Haruki Murakami's "Underground"

I'm planning to visit Japan in August and so when I found Haruki Murakami's work of journalism Underground at Kramerbooks in D.C., I bought it immediately, for who can resist a book subtitled "The Tokyo Gas Attack and the Japanese Psyche"?

The first, and bigger, part of the book consists of interviews with the victims of the gas attacks, and the family of those who died. These interviews are ordered according to the subway lines on which the Aum attack on March 20, 1995, a Monday, took place. Dissatisfied with the presentation by the Japanese media of a collective image of "the innocent Japanese sufferer," Murakami wanted to discover and document the actual people behind the label of victims, to recognize that each person had, as he puts it, "a face, a life, a family, hopes and fears, contradictions and dilemmas." Most interesting, and moving, are the interviews of the subway staff who had to respond to the emergency. Their interviews are suffused with pain, guilt, horror, self-justification, and, above all, bewilderment over unanswerable what-if questions.

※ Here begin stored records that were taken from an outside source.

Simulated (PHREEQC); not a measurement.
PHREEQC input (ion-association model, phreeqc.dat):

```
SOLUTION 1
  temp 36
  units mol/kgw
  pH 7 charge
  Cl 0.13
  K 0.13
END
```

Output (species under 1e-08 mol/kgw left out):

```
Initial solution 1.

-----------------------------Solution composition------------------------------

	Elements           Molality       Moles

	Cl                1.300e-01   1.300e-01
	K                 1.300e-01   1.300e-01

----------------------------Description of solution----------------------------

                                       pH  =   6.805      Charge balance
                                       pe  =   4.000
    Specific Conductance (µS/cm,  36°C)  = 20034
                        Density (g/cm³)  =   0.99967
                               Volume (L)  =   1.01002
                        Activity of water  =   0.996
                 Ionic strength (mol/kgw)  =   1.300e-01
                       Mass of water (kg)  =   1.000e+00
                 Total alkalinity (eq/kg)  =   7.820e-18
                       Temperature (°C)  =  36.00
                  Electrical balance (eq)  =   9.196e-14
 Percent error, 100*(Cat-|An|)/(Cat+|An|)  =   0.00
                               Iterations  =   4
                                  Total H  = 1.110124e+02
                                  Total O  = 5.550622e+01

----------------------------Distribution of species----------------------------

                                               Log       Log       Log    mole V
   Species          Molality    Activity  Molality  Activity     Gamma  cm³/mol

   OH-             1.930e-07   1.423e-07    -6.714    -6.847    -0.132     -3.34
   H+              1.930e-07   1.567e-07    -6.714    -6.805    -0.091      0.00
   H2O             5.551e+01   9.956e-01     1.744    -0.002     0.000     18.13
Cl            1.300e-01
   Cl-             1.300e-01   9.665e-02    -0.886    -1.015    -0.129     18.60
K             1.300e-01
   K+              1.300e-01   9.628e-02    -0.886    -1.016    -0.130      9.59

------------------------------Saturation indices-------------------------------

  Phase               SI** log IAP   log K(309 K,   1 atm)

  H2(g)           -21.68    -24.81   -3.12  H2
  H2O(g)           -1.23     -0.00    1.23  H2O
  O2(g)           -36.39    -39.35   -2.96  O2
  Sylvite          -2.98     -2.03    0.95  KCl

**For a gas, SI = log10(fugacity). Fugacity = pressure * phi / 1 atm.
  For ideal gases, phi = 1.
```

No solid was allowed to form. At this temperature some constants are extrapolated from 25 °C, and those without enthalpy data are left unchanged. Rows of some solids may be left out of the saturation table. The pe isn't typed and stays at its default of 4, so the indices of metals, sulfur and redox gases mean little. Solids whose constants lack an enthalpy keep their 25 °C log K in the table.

Part Two of the book consists of interviews with former and present members of the Aum sect, though not with the attackers who were imprisoned or still on trial at the writing of the book. Most members interviewed have struggled with the meaning and purpose of life since young, while feeling alienated from the conformism and competition that they saw around them. They report their strong sense of relief when they became a renunciate and pledged themselves to follow Asahara, the leader of the sect, unconditionally. Even after the gas attack, they hold on to the idea that there is some good in the sect's teaching, and some try to locate a point in time when the organization went wrong.

Intriguing detail, from Akio Namimura's interview: when the police took him in for questioning, for being an Aum member, they asked him to trample on a photo of Shoko Asahara to prove that he had renounced his faith, "like it was in the Edo period when they made the Japanese Christians renounce their faith by stepping on a drawing of Jesus," Namimura comments.

In an essay that concludes Part One, Murakami reflects on what actually happened in the Tokyo Subway on that fateful day. Thinking about how Aum members actively sought to be controlled by Asahara, he wrote some perspicacious remarks about narrative:

If you lose your ego, you lose the thread of that narrative you call your Self. Humans, however, can't live very long without some sense of a continuing story. Such stories go beyond the limited rational system (or the systematic rationality) with which you surround yourself; they are crucial keys to sharing time-experience with others. 
Now a narrative is a story, not logic, not ethics, nor philosophy. It is a dream you keep having, whether you realize it or not. Just as surely as you breathe, you go on ceaselessly dreaming your story. And in these stories you wear two faces. You are simultaneously subject and object. You are the whole and you are a part. You are real and you are shadow. "Storyteller" and at the same time "character." It is through such multilayering of roles in our stories that we heal the loneliness of being an isolated individual in the world.

Aum members, however, gave up the complications and confusions of their own narrative and accepted the simplified, junky, and cobbled-together narrative put out by Asahara. Murakami, however, turns the knife further and deeper, by asking the reader:

Haven't you offered up some part of your Self to someone (or something), and had taken on a "narrative" in return? Haven't we entrusted some part of our personality to some greater System or Order? And if so, has not that System at some stage demanded of us some kind of "insanity"? Is the narrative you now possess really and truly your own? Are your dreams really your own dreams? Might not they be someone else's vision that could sooner or later turn into nightmare?